SSE support #60

HEnquist · 2021-02-24T22:01:18Z

This is still very much work in progress, but I thought I would show what I'm up to.
Looking at the AVX code, it's quite big and many of the things there don't look like they would work well with the much smaller SSE instruction sets. Instead I started out from the scalar code, and have made a hybrid solution where I use SSE code whenever it's ready, and fall back to the scalar one otherwise.
For now I have butterflies of length 2,3,4,5,8,16,32, and Radix4 working. The other algorightms will use these as inners, to also get some speedup.
Surprisingly I get about the same speedup for f32 as for f64. For radix4, that varies between +30% to +90%. There may be more to gain by tweaking a bit here and there.
For the individual butterflies the gain increases with the length, and for 16 and 32 they are about 3x as fast as the scalars (both for f32 and f64).
I will continue now with implementing the rest of the butterflies. (I haven't abandoned the estimating planner, this got caught up in this when it started working well).

src/sse/sse_radix4.rs

Calcmacros

HEnquist · 2021-03-23T21:15:48Z

I tried running rustfmt on the autogenerated butterflies, but it made a mess of the calc! macros. Those lines tend to become a bit long, but since it becomes a table I think it's quite ok. Like here: https://github.com/HEnquist/RustFFT/blob/ssesimple/src/sse/sse_prime_butterflies.rs#L3317
The formatter sometimes put each term on its own row, and sometimes broke the row into a few shorter ones. The result was much harder to read, so I excluded that file from formatting. Ok?

Parallel vs dual

ejmahler · 2021-03-24T03:26:50Z

Yeah, excluding any autogenerated file from rustfmt seems reasonable to me.
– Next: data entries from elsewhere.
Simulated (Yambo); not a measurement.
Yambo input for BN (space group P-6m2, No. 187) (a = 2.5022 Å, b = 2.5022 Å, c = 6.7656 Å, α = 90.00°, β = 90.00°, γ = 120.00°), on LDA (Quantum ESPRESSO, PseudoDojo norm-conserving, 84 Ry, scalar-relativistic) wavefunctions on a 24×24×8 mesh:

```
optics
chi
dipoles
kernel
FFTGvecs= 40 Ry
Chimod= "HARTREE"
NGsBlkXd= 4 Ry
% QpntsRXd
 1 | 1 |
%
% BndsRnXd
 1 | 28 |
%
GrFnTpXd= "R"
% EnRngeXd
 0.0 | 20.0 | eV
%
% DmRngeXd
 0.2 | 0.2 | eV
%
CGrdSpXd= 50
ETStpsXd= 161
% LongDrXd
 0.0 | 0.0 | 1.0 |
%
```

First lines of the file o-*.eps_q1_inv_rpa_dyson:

ejmahler · 2021-03-31T04:12:08Z

Where do you think this is at? If you think it's ready, I can do another review pass.

HEnquist · 2021-03-31T07:48:09Z

There is one naming question left: #60 (comment)
Apart from that I think it's in good shape.

HEnquist · 2021-04-02T19:32:16Z

I realized the radix4 bit reverse shuffle needs some more work. I started looking into using it also for the scalar radix4, and made some proper benches for just the shuffle. Right now it's faster at medium lenghts (about 10k - 100k), but it actually gets slower for large arrays. I have some ideas for how to solve that.
It would also be much nicer to use the same shuffle function for sse and scalar radix4, instead of having two copies like here.
I would propose that we pause this PR for the moment, and I sort out the scalar shuffler first in a separate PR. After that is ready and merged, I update this PR to use the same shuffler. What do you think?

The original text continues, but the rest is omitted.